The mid-engined icon is still hard to resist.
The mid-engined Lamborghini Miura was like nothing else before it when it arrived in the 1960s. Its unique layout spawned countless classic Lambos, including the venomous Aventador S we have today. Fewer than 800 Miuras were made, which is why it's not a big shock when it sells for upwards of $2 million when one does go up for auction. But even rarer than the Miura is the Miura SV (Spinto Veloce), of which only 147 were built. It arrived in 1971 with its output increased to 380 horsepower from the V12 engine - it could reach almost 180 mph, a remarkable feat for the period. We named the lighter, track-version of this car, the SVJ, as one of the rare Lamborghinis we'd love to own.

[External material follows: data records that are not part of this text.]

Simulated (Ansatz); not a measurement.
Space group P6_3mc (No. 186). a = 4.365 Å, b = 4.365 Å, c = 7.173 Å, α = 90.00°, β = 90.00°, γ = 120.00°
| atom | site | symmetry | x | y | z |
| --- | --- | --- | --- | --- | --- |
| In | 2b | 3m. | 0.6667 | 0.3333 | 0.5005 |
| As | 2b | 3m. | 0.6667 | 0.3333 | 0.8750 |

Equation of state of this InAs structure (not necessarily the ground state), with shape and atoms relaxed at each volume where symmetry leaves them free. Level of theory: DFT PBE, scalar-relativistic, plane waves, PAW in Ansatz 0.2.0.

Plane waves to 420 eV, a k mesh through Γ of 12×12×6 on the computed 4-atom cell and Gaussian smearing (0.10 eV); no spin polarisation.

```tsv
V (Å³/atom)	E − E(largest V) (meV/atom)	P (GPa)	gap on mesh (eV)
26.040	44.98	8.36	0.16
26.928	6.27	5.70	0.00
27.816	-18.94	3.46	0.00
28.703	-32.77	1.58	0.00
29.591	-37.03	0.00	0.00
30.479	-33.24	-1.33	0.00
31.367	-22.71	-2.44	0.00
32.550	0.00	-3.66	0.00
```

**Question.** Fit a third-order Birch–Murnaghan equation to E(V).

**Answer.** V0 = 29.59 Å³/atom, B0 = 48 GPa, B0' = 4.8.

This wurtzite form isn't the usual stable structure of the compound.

The version you see here is currently waiting for a lucky owner at Silverstone Auctions and is expected to fetch between £1,800,000 and £2,400,000 (up to $3.03 million). You don't end up with an estimate like that unless the car is something truly special, which this one is. Not only does it have just 32,014 miles on the clock, but it's one of the final few cars that had the more desirable split-sump engine. It's also one of just 11 right-hand drive versions. Originally left-hand drive, an Australian importer acquired this Miura after having it converted to right-hand drive, which was necessary to enable the car to be imported Down Under.
Chassis number 5036 is finished in Rosso Corsa and comes fitted with a limited-slip differential and air conditioning. Between 2004 and 2005, extensive refurbishments by Lamborghini Australia were said to total around $56,000. In 2010, it was imported to the UK and the paintwork was redone. The pictures are evidence that all work done on this Miura SV was meticulously completed and great effort was made to keep it as original as possible. It must be a joy to drive with its unfiltered V12 and five-speed manual gearbox, and whoever has the means to acquire this gem probably won't regret their decision.